The era beginning around 500 B.C. marked a seismic shift in human consciousness. Greece saw its first, pre-Socratic philosophers (Thales, Anaximander, Anaximenes, Anaxagoras, Xenophanes, Empedocles, and especially everyone’s favorite, Heraclitus) question the nature of reality for the first time.
In China
In the East, philosophical and religious revolutions were also taking place. British orientalist and sinologist Arthur Waley (who in the first half of the 20th century produced popular translations of China’s Tao Te Ching and Journey to the West, abbreviated in English as The Adventures of Monkey) provides some insight into the innovations in Chinese thought:
I want to give some idea in this introduction of the interplay between two contrasting attitudes toward life, the pre-moral and the moral, and the gradual victory of the second over the first. All societies of which we know have passed through a pre-moral phase. Pre-moral is merely a negative name, so I have got into the habit of thinking of it as “auguristic-sacrificial,” for its tendency to make [its activity] center largely around the twin occupations of augury and sacrifice.
These, however, are merely means toward a further end: the maintenance of communication between Heaven and Earth. It is easy enough to see what Earth means: It means the people who dwell on earth. Now Heaven, too, is a collective term and means the people who dwell in Heaven — the ancestors — and they are ruled over by the “supreme ancestor,” first of the ancestral line. They know the whole past of the tribe and therefore can calculate its whole future. By means of augury it is possible to use their knowledge. Of all elements in ritual, “none is more important than sacrifice” (Li Chi). Constantly in early Chinese literature the maintenance of offerings to the ancestors is represented as the ultimate aim of all social institutions. A country that is unable to keep up these offerings has lost its existence.

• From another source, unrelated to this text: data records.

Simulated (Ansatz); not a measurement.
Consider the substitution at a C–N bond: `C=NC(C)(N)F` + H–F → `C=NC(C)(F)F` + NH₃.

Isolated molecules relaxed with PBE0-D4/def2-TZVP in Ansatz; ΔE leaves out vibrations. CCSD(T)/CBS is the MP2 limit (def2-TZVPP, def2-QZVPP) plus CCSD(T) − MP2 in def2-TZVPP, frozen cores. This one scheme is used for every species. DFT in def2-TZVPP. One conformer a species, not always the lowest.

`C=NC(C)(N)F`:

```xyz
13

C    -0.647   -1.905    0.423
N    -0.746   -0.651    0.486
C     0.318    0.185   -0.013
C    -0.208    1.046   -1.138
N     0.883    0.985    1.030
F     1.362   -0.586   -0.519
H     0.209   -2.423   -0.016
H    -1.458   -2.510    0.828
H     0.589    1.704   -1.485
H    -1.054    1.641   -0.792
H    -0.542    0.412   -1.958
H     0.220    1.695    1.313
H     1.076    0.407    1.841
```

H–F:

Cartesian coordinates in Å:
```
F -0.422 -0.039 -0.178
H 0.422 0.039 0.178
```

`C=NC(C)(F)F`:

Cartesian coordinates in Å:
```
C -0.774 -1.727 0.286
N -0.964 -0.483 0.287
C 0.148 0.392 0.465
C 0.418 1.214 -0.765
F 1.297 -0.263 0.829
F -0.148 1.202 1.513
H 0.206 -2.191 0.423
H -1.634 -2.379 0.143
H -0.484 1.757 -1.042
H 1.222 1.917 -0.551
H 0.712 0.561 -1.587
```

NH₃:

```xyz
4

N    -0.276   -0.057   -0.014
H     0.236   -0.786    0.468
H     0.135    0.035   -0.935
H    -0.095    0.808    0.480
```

Into this outlook there enters no notion of actions or feelings that are good in themselves. People of the tenth century B.C. would assuredly have been at a complete loss to understand what Mencius, in the second half of the third century [~250] B.C., meant by his passionate and moving plea for the theory that “man is by nature good.” Goodness, to these early people, meant obtaining lucky omens, keeping up the sacrifices; goodness meant conformity to the way of Heaven, that is to say, to the way of the Ancestors collectively; it meant the possession of “power” that this conformity brings. What possible meaning could it have to say that man is “born good”?
Man, indeed, was discovering that he was a much more interesting creature than he had supposed. There dwelt inconspicuously within him a strange thing called a soul, which was of the same nature as the venerated Ancestors in Heaven, as the spirits of the rivers, hills and groves. There was, moreover, buried in his heart, a mysterious power which, if he would but use it, enabled him to distinguish between these two new classes into which he now divided everything — the morally good and the morally bad — to discriminate with a sense as unerring as that which enabled him to tell the sweet from the bitter, the light from the dark.
Never in the most ancestor-fearing days, when Heaven had an eye that saw all, an ear that heard all, had it been suggested that the whole universe lay, concentrated as it were, inside the Supreme Ancestor or any one of the Dead Kings. Yet this was the claim that Mencius made for the common man: “The ten thousand things,” he said, meaning the whole cosmos, “are there complete, inside us.” 1
During the same period in China appeared the doctrine of Confucius (551-479 B.C.), “an agnostic who was against Taoism and sought to resolve all difficulties in the world through morality. He was, according to Max Weber, ‘a rationalist absolutely free of the metaphysical and of any religious tradition who … built up a morality based on the nature of man and the needs of society.’” 2
From the above quotations we begin to see how in the period around 600 to 100 B.C., humanity underwent a major psychological shift. Whereas before Man had appeased his existential terror of the natural world through animal and human sacrifice to the ancestors or the gods, now he discovered something of value within himself — a hidden structure, a power, an ordering principle, a light — an immortal soul! This discovery internalized everything. No longer by ritual sacrifice would Man control Nature — but by renunciation, self-discipline and moral conduct! And so, by about 300 B.C., Morality and its twin Asceticism were born.
In India
Evidence of this psychological shift can be found, for example, in the Bhagavad Gita, the Song of the Lord, a foundational text of Hinduism and yoga composed around 200 B.C. The Gita produced a synthesis of all the major religious and philosophical strands current at the time, and attempted to present them as a nondualistic message of hope. Says the Lord: “All worship is mine. I am the goal of life.” (paraphrasing 9:18, 9:24). This consolidation was undertaken partly in response to the runaway success of the new ascetic and moralistic religions: Jainism and Buddhism. So the Gita preserved the doctrine of rebirth and transmigration as a result of people’s ignorance of the divine, of their own “true nature.”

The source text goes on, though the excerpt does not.